Engineers relied on analog methods until the arrival of commercial computers in the 1970s, which had sufficient capacity and an affordable price to begin the digital transformation. Here’s a summary of the history of engineering tools that every energy engineer relies on.
Engineering 1.0 era – pre-history to 1760
Early engineering relied on simple tools:
- Papyrus, and then parchment for writing and drawings.
- Straightedges and t-squares to draw lines.
- Ropes to measure distances.
- Plumb-bobs to ensure a vertical line.
- Wooden models.
- Arithmetic and basic geometry,
Design drawings were closer to artistic sketches than the technical drawings we see on monitors today.
The advantage was that any illiterate craftsman could understand and produce the designs. The drawings were sufficient to build pyramids, temples, aqueducts, roads, bridges, churches, castles and fortresses.
The disadvantages included lots of verbal communication to clarify requirements, experimentation to reduce structural failures, the inability to work offsite, and an occasional lack of symmetry.
Once Brunelleschi established the laws of linear perspective in Florence, Italy, by 1420, early engineers could realistically depict mechanical devices for the first time.
Engineering 2.0 era – 1760 to 1970
The invention of steam power by James Watt and others started the Industrial Revolution and triggered the Engineering 2.0 era. Engineering tools that were used and refined include:
- Pencils, pens, ink and erasers.
- Paper for writing and drawings.
- Leroy lettering set and templates.
- French curves and triangles.
- Rulers, scales and micrometers.
- Protractors, dividers and compasses.
- Tacks and push pins.
- Slide rules and then calculators.
- Drawing boards.
- Cardboard and then plastic models.
- Mathematics and complex geometry,
Engineering drawings evolved during this period to include many features that we take for granted today using more modern digital tools such as:
- Multiple views of designs for structural, electrical or mechanical aspects.

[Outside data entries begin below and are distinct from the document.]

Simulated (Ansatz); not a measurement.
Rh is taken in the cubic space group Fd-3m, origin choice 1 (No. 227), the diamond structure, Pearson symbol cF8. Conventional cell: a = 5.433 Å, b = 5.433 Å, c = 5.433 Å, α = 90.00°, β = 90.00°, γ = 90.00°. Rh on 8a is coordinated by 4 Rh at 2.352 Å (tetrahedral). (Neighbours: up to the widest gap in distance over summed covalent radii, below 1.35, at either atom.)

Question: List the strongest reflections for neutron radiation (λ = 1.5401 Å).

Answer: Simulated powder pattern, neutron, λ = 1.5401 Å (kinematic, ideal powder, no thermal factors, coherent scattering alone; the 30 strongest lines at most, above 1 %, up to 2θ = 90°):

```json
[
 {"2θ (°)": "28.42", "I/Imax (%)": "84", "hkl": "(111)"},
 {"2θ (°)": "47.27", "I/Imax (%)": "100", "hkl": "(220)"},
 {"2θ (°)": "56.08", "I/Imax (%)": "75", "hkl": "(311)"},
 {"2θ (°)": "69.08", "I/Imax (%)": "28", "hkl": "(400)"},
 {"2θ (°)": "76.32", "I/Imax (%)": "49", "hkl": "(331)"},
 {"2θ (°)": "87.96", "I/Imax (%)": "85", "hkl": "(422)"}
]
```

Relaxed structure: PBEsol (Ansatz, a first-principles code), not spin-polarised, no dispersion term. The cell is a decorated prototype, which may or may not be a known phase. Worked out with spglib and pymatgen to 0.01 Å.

- Orthographic drawing projections.
- Isometric and section views.
- Dimensions and scaled drawings.
- Title blocks and revisions.
- Notes, tables and bills of material.
This engineering technology was sufficient to build many types of industrial plants: tall buildings, automobiles, large ships, aircraft, complex engines, rockets, nuclear bombs and reactors. Engineers designed and built the energy infrastructure, including dams, electrical turbines, wells, natural gas plants, refineries, and pipelines.
Engineering 3.0 era – 1970 to 1995
The Engineering 3.0 era began with 2D computer-aided design (CAD) systems using the recently developed computers. These systems started on mainframe computers, then moved to UNIX workstations and finally became available on DOS personal computers (PCs). 2D CAD systems began the digital transformation of engineering work. 2D CAD offered the following advantages:
- Geometry could be easily moved, copied and erased.
- An unlimited drawing size that could design the smallest components to the largest machine or facility at any desired scale.
- A symbols library of commonly used geometries that could be quickly inserted.
- Integrated text.
- Automatic generation of bills of material (BOM).
- Engineering calculations for areas, the center of gravity, moments of inertia and minimum distances.
The shortcomings of 2D CAD included the following:
- Irritatingly slow performance when opening a drawing, panning or zooming in on the drawing.
- Software limitations.
- Hardware and software costs.
This digital technology was sufficient to build more sophisticated and better-performing versions of everything built in the Engineering 2.0 era, plus electronic components and products. Digital technology enabled offsite manufacturing of components and modules to reduce lower productivity onsite labour and improve quality through consistency. In energy, the digital transformation produced the electronic control of facilities or SCADA.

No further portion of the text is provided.